Notes on the Nembutsu
Reflections on the wasan of Shinran

Jodo Wasan 39

The delicate, wondrous sounds of jewel-trees
        in the jewel-forests
Are a naturally pure and harmonious music,
Unexcelled in subtlety and elegance,
So take refuge in Amida, the music of purity.

Pure Music

Perhaps samvrti satya - the worldly or encapsulated, enveloped aspect of the 'two truths' - can afford an opportunity to assist us in the movement towards liberation. The two truths work in a synergy. The dharma constantly descends into the world of illusion and wandering for the sake of suffering beings. So music, too, has a place in the scheme of salvation and liberation. Here, Shinran Shonin, in keeping with the sutras, expounds the meaning of the transformed land (keshindo) - as being the repesentation of the ideal world of the dharma. And music is one of the instruments of spiritual awakening.

In the world, music describes a plethora of genera. It includes rap, rock, dance, nightclub, swing, jazz, 'classical'1 and a huge repertoire of sounds and structures. In the Buddha Dharma, however, the purpose of music is to encourage in us a reflective, introspective, calm and joyful disposition so that we can deepen our understanding.

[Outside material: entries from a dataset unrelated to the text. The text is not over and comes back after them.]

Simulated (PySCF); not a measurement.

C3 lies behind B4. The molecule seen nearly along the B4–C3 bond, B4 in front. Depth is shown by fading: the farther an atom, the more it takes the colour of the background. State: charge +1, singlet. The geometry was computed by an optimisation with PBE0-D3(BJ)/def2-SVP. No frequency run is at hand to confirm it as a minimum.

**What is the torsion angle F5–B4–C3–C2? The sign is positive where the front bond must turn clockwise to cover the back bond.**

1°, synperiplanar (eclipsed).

While much western music has the power to assist us in this way, much of it does not. A lot of music stirs the passions - sometimes unwelcome passions. Much music of the nineteenth century, (the 'romantic' era), is very stirring and while it is delightful and beautiful - and very much to be celebrated and enjoyed - it is not useful in a Buddhist sense. Those of us who love music are fortunate that as well as the stirring, arousing and moving music that we so much enjoy, there is also a class of music within our very own tradition that resembles the description of music in the Pure Land: 'natural, serene' and replete with 'pathos, grace, elegance, and resonance'.

The music of Johann Sebastian Bach (1685-1750) comes close in the sense that it is balanced, harmonious, conducive to introspection, calm and joy. In our times I think, for example, that the music of Philip Glass (b. 1937) is full of 'pathos, grace and elegance'; it always induces me to contemplate my bonno and my distance from the pure music of keshindo while, at the same, time focussing my heart and mind onto some inexplicable pure point or surface. It goes without saying that Philip Glass is influenced by his Indian friend Ravi Shankar.

Henryk Górecki is an immensely popular composer who touches some Buddhist sensibilities very well in his sounds; and there are many others - for example the Australian composers Ross edwards and Graeme Koehne, perhaps.

However closely the instrumental, vocal and orchestral music of the European post-enlightenment may approach the 'pathos, grace, elegance, and resonance' of the dharma, there is nothing ultimately Buddhist about it. Almost all post-enlightenment themes and modalities are designed to contruct and enhance ego, stir sometimes unhelpful emotions and convey ideas and opinions. Buddhist music, on the other hand, is essentially redolent with emptiness, of shunyata; it pacifies, engenders harmony, inspires yoga, union, prajna, wisdom, and karuna, compassion.

The primary musical form in the Buddhist dispensation is the chanting of the teachings of the Buddha and the sangha. There are two kinds of chanting. One is the recitation of Buddhist teachings in a monotone (dokkyo) and the other incorporates melodies (shomyo) as when, in the Shin liturgy, we chant the wasan and the nembutsu. Sometimes musical instruments are used in Buddhist orchestras to convey the same themes as the chanting of sutras; the music of - not the European enlightenment, but - the enlightenment of the Buddha, emptiness, not-self, compassion, peace, harmony and joy.